This lab allows you to practice and apply the concepts and techniques taught in class.
Upon completion of this lab, you will be able to:
-
Use SQL built-in functions such as COUNT, MAX, MIN, AVG to aggregate and summarize data, and use GROUP BY to group data by specific columns. Use the HAVING clause to filter data based on aggregate functions.
-
Use SQL to clean, transform, and prepare data for analysis by handling duplicates, null values, renaming columns, and converting data types. Use functions like ROUND, DATE_DIFF, CONCAT, and SUBSTRING to manipulate data and generate insights.
-
Use conditional expressions for creating new columns.
Before this starting this lab, you should have learnt about:
- SELECT, FROM, ORDER BY, LIMIT, WHERE, GROUP BY, and HAVING clauses.
- DISTINCT keyword to return only unique values, AS keyword for using aliases.
- Built-in SQL functions such as COUNT, MAX, MIN, AVG, ROUND, DATEDIFF, or DATE_FORMAT.
- CASE statement for conditional logic.
Welcome to the SQL Data Aggregation and Transformation lab!
In this lab, you will practice how to use SQL queries to extract insights from the Sakila database which contains information about movie rentals.
You will build on your SQL skills by practicing how to use the GROUP BY
and HAVING
clauses to group data and filter results based on aggregate values. You will also practice how to handle null values, rename columns, and use built-in functions like MAX
, MIN
, ROUND
, DATE_DIFF
, CONCAT
, and SUBSTRING
to manipulate and transform data for generating insights.
Throughout the lab, you will work with two SQL query files: sakila-schema.sql
, which creates the database schema, and sakila-data.sql
, which inserts the data into the database. You can download the necessary files locally by following the steps listed in Sakila sample database - installation.

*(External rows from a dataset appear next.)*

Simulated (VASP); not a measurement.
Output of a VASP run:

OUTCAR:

You can also refer to the Entity Relationship Diagram (ERD) of the database to guide your analysis:
Imagine you work at a movie rental company as an analyst. By using SQL in the challenges below, you are required to gain insights into different elements of its business operations.
-
You need to use SQL built-in functions to gain insights relating to the duration of movies:
- 1.1 Determine the shortest and longest movie durations and name the values as
max_duration
andmin_duration
. - 1.2. Express the average movie duration in hours and minutes. Don't use decimals.
- Hint: Look for floor and round functions.
- 1.1 Determine the shortest and longest movie durations and name the values as
-
You need to gain insights related to rental dates:
- 2.1 Calculate the number of days that the company has been operating.
- Hint: To do this, use the
rental
table, and theDATEDIFF()
function to subtract the earliest date in therental_date
column from the latest date.
- Hint: To do this, use the
- 2.2 Retrieve rental information and add two additional columns to show the month and weekday of the rental. Return 20 rows of results.
- 2.3 Bonus: Retrieve rental information and add an additional column called
DAY_TYPE
with values 'weekend' or 'workday', depending on the day of the week.- Hint: use a conditional expression.
- 2.1 Calculate the number of days that the company has been operating.
-
You need to ensure that customers can easily access information about the movie collection. To achieve this, retrieve the film titles and their rental duration. If any rental duration value is NULL, replace it with the string 'Not Available'. Sort the results of the film title in ascending order.
- Please note that even if there are currently no null values in the rental duration column, the query should still be written to handle such cases in the future.
- Hint: Look for the
IFNULL()
function.
-
Bonus: The marketing team for the movie rental company now needs to create a personalized email campaign for customers. To achieve this, you need to retrieve the concatenated first and last names of customers, along with the first 3 characters of their email address, so that you can address them by their first name and use their email address to send personalized recommendations. The results should be ordered by last name in ascending order to make it easier to use the data.
- Next, you need to analyze the films in the collection to gain some more insights. Using the
film
table, determine:- 1.1 The total number of films that have been released.
- 1.2 The number of films for each rating.
- 1.3 The number of films for each rating, sorting the results in descending order of the number of films. This will help you to better understand the popularity of different film ratings and adjust purchasing decisions accordingly.
- Using the
film
table, determine:- 2.1 The mean film duration for each rating, and sort the results in descending order of the mean duration. Round off the average lengths to two decimal places. This will help identify popular movie lengths for each category.
- 2.2 Identify which ratings have a mean duration of over two hours in order to help select films for customers who prefer longer movies.
- Bonus: determine which last names are not repeated in the table
actor
.
- Fork this repo
- Clone it to your machine
Complete the challenges in this readme in a .sql
file.
- Upon completion, run the following commands:
git add .
git commit -m "Solved lab"
git push origin master
- Paste the link of your lab in Student Portal.